Income taxes:    We pay income taxes based on the tax statutes, regulations, and case law of the various jurisdictions in which we operate. Significant judgment is required in determining the timing and amounts of deductible and taxable items, and in evaluating the ultimate resolution of tax matters in dispute with tax authorities.
We recognized the income tax effects of the Tax Act in our 2018 and 2017 financial statements in accordance with Staff Accounting Bulletin No. 118, which provides SEC staff guidance for the application of ASC Topic 740, Income Taxes. Note 19 of the Financial Statements provides additional information.
The benefits of uncertain tax positions are recorded in our financial statements only after determining it is likely the uncertain tax positions would withstand challenge by taxing authorities. We periodically reassess these probabilities and record any changes in the financial statements as appropriate. Liabilities for uncertain tax positions, including interest and penalties, were $334 million and $363 million at February 2, 2019 and February 3, 2018, respectively, and primarily relate to continuing operations. We believe the resolution of these matters will not have a material adverse impact on our consolidated financial statements. Income taxes are described further in Note 19 of the Financial Statements.

Pension accounting:    We maintain a funded, qualified defined benefit pension plan, as well as several smaller and unfunded nonqualified plans for certain current and retired team members. The costs for these plans are determined based on actuarial calculations using the assumptions described in the following paragraphs. Eligibility and the level of benefits varies depending on team members' full-time or part-time status, date of hire, age, and/or length of service. The benefit obligation and related expense for these plans are determined based on actuarial calculations using assumptions about the expected long-term rate of return, the discount rate, and compensation growth rates. The assumptions, with adjustments made for any significant plan or participant changes, are used to determine the period-end benefit obligation and establish expense for the next year.
Our 2018 expected long-term rate of return on plan assets of 6.30 percent is determined by the portfolio composition, historical long-term investment performance, and current market conditions. A 1 percentage point decrease in our expected long-term rate of return would increase annual expense by $39 million.
The discount rate used to determine benefit obligations is adjusted annually based on the interest rate for long-term high-quality corporate bonds, using yields for maturities that are in line with the duration of our pension liabilities. Our benefit obligation and related expense will fluctuate with changes in interest rates. A 1 percentage point decrease to the weighted average discount rate would increase annual expense by $68 million.
Based on our experience, we use a graduated compensation growth schedule that assumes higher compensation growth for younger, shorter-service pension-eligible team members than it does for older, longer-service pension-eligible team members.
Pension benefits are further described in Note 24 of the Financial Statements.

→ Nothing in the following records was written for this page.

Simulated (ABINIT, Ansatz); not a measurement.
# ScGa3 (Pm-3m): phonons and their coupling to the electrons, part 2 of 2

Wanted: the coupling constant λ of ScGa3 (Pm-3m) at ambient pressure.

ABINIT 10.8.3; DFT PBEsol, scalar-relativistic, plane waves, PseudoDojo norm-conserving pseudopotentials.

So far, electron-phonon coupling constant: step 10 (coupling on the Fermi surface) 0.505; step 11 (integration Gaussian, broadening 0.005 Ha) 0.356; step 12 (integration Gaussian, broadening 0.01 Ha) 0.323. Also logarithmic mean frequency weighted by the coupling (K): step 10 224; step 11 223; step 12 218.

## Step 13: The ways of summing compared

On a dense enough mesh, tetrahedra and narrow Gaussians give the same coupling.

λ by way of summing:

Legal and other contingencies:    We believe the accruals recorded in our consolidated financial statements properly reflect loss exposures that are both probable and reasonably estimable. We do not believe any of the currently identified claims or litigation may materially affect our results of operations, cash flows, or financial condition. However, litigation is subject to inherent uncertainties, and unfavorable rulings could occur. If an unfavorable ruling were to occur, it may cause a material adverse impact on the results of operations, cash flows, or financial condition for the period in which the ruling occurs, or future periods. Refer to Note 15 of the Financial Statements for further information on contingencies.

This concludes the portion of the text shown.